“The New Tyranny: Carbon Monoxide Detectors?”

This story reminds me that, when I was in grad school, the state of Massachusetts instituted a seat-belt law which became a big controversy. A local talk show host made it his pet project to shoot down the law, and he succeeded! There was a ballot initiative and the voters repealed the seat belt law. A few years later the law returned (it was somehow tied in with Federal highway funding, I think, the same way they managed to get all the states to up the drinking age to 21), and, oddly enough, nobody seemed to care the second time around.

It’s funny how something can be a big political issue one year and nothing the next. I have no deep insights on the matter, but it’s worth remembering that these sorts of panics are nothing new. Recall E.S. Turner’s classic book, Roads to Ruin. I think there’s a research project in here, to understand what gets an issue to be a big deal and how it is that some controversies just fade away.
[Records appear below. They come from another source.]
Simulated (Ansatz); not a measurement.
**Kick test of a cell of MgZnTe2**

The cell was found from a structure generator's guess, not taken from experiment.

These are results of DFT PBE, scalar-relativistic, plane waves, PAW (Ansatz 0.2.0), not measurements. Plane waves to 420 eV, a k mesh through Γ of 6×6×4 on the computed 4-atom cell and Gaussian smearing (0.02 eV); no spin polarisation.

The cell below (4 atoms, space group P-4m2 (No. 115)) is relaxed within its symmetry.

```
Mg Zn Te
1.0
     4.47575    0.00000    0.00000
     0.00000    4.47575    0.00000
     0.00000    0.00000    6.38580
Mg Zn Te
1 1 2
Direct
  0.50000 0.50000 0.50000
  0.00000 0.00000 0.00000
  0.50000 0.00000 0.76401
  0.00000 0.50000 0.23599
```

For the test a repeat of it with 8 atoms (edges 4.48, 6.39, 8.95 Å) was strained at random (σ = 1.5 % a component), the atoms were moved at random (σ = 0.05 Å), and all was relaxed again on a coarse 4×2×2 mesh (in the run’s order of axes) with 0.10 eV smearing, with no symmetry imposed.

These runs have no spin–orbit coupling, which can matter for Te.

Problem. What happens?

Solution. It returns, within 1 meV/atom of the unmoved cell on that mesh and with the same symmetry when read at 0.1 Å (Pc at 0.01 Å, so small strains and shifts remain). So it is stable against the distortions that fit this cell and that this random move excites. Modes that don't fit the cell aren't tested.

2 thoughts on ““The New Tyranny: Carbon Monoxide Detectors?”

  1. In my particular (Canadian) city, we have just had an example of when a debate seemed to have faded away but got pushed back to the front burner after 20 years and a good public health initiative was repealed.

    *sigh*

  2. Remember when flag-burning was a big issue, and there was a movement to make it unconstitutional to burn an American flag? These culture wars are just ridiculous.